The garden ran half the way down the length of the property - the orchard being
the other half. The garden on the south side was thick clay, but the centre and north side had large amounts of fine cinders mixed into the clay that had
helped to break it down into a workable soil from which vegetable crops were grown. From just inside the garden gate between the centre and north side of
the garden were the two posts for the washing line. Walking along side the washing line on a path made of cinders and compacted ash, the shade of
orchard was reached and the grass path way between the trees. The first trees that stood before us on the left were a variety of eating apple and on the right a
pear tree, and behind these were two more trees that produced big green cooking apples. Once beyond the trees the boundary fences taper inwards to about six feet at the end of the property.
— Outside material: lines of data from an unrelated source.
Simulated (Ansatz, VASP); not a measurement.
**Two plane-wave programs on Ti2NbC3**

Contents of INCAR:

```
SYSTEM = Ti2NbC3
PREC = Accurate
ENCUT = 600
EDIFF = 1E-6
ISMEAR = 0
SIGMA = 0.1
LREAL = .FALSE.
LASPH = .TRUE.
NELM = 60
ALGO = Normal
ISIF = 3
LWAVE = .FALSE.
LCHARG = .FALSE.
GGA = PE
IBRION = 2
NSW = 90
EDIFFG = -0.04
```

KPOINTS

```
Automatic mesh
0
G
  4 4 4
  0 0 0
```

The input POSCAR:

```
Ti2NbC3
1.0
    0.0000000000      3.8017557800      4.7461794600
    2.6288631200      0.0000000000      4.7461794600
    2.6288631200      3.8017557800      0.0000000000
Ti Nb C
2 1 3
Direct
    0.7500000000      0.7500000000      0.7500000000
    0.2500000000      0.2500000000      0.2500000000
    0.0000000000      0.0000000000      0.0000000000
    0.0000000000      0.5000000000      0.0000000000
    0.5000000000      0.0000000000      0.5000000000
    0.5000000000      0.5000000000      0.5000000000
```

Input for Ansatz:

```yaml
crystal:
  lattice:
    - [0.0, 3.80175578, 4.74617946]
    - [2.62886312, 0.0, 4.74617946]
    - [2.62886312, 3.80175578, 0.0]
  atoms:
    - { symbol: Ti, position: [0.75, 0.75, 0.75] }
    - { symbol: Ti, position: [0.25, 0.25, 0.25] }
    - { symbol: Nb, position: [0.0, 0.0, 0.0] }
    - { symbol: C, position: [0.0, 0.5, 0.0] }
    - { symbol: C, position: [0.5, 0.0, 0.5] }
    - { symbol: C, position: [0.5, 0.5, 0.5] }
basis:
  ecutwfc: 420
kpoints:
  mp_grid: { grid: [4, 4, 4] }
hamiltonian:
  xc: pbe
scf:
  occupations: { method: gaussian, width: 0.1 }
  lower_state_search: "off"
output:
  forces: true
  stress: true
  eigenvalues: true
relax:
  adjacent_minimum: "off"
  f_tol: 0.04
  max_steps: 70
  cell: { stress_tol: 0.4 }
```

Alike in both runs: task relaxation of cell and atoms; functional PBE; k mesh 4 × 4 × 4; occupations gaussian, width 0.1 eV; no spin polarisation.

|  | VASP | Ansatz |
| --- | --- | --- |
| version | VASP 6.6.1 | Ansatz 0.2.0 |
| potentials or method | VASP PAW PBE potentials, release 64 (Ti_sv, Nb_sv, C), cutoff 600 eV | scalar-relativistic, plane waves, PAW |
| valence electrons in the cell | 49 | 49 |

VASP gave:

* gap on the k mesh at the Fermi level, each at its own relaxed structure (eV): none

Walking back up through the garden the back of the house with the rear
bedroom window could be seen, and the chimney belonging to the wash house. But to on the right of these buildings was a strip of garden six feet wide that ran the full length of the house.
The house downstairs
Facing the front door
your eyes were drawn to the highly polished brass letter box and door knob. Opening the door one noticed the sturdiness of its construction and when inside the two heavy bolts on it, one at the top and one
at the bottom, and also the large key protruding from the lock. Another thing that may have been noticed was the colour of the paint, most of the wood work
was a dark chocolate brown, the other colours were green and a shade of cream. These would have been the colours used by the railway company as
they came at regular intervals and repainted their properties. Looking down the hall four doors can be identified, two on the left, one straight ahead, the other
on the right. The stairs could be seen once the front door was closed on the right.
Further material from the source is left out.